Insurers can hold only 5% in promoter company, stipulates new insurance ordinance
New insurance ordinance also does away with existing 10% cap on the equity stake insurers can hold in other companies.

To be sure, the Insurance Regulatory and Development Authority (Irda) has fixed a ceiling of 5% of the total-owned fund of the insurer. Experts said that the move to fix a 5% cap is aimed at preventing a contagion risk and preventing subsidiaries from propping up the shares of parent companies.
At the same time, the ordinance has done away with the existing 10% cap on the equity stake that insurers can hold in other companies. Instead, it gives regulator Irda the discretion to fix a ceiling on investments in other companies.
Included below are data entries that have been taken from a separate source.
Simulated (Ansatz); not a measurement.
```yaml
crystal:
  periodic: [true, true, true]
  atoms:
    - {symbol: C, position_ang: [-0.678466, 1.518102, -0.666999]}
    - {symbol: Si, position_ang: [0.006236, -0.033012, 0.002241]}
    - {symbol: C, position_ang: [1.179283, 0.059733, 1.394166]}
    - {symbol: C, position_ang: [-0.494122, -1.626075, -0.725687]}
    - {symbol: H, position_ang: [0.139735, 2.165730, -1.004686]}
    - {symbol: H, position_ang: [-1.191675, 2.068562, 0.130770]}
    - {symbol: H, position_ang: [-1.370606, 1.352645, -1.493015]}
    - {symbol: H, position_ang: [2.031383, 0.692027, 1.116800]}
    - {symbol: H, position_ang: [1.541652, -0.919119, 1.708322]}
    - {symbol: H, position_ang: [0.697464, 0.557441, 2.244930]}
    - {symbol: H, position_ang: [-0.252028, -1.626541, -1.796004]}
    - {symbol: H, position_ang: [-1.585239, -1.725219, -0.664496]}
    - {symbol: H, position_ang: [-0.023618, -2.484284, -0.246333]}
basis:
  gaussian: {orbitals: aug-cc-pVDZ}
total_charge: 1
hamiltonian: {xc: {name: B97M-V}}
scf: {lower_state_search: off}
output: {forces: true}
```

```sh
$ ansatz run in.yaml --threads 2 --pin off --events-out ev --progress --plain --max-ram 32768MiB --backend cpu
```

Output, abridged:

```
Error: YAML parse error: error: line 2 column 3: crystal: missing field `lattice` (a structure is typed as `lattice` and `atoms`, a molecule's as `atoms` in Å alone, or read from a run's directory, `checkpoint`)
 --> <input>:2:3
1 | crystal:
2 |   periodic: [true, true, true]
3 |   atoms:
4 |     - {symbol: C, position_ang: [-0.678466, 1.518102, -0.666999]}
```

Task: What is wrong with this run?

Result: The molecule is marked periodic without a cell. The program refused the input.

The Insurance Act 1938, which currently prevails, says that an insurance company can acquire 10% of the issued capital of a company or bank or 10% of its own investible funds, whichever is lower. In the past, Irda contemplated a higher investment limit to accommodate Life Insurance Corporation (LIC) of India, which had crossed the 10% investment cap.
Traditionally, LIC had been holding sizable equity in several companies at the behest of the government. Any move to lower the stake to below 10% would have resulted in a sharp reduction in share prices. To prevent this, a special dispensation was made for LIC under Section 21 and 46 of the LIC Act giving absolute powers to the central government on matters relating to the state-owned company, including investments. LIC manages a corpus of Rs 20 lakh crore and has crossed the equity threshold of 10% in several banks One expert sounded a warning.
“If Irda is not firm, powerful corporates can arm-twist Irda to approve large investments in a single company,” said Srinivasan Kalambur, former whole-time member of Irda. Others said that the cap of 5% on a promoter company and removal of the 10% cap on holding of another company complements each other.